By January 2014, Flappy Bird topped the Apple and Google Play charts with in-app advertising revenue estimated at $50,000 per day. Despite this success, Nguyen announced on 8 February 2014, via Twitter: ‘I am sorry Flappy Bird users, 22 hours from now, I will take Flappy Bird down. I cannot take this anymore’. This was Nguyen’s response to abusive Twitter messages from frustrated players and his own concerns that the game was proving too addictive. Following its removal hundreds of unofficial clones and tributes appeared online.

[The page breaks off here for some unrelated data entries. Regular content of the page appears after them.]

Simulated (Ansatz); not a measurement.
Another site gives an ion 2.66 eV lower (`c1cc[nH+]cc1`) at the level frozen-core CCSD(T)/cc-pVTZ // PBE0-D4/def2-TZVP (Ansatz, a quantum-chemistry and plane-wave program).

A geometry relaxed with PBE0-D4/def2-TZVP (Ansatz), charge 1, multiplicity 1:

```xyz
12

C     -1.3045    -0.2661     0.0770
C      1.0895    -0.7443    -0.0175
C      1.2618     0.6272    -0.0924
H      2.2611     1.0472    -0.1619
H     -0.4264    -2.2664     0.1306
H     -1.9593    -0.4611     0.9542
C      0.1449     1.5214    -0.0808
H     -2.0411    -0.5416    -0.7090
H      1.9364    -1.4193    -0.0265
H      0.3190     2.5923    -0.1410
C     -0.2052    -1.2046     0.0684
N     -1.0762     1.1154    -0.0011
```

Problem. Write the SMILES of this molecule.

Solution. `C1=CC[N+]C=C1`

The game acquired by the V&A is in the Android Package File format which is a packaged, portable programme with a defined infrastructure designed for Android smart phones. Flappy Bird’s graphics and play design is linked to the modern retro trend of retrogaming culture. Retrogaming as a subculture of video gaming is the playing of video games designed prior to the mid-1990s, before the 5th generation of modern video game consoles took off with Sony’s 1994 Playstation. Games console manufacturers from this period (the mid 1970s-1990s) include Atari, Sega and Nintendo. Today this is a prevalent design trope in the culture of independent video game development, designed without the financial support of a video game publisher.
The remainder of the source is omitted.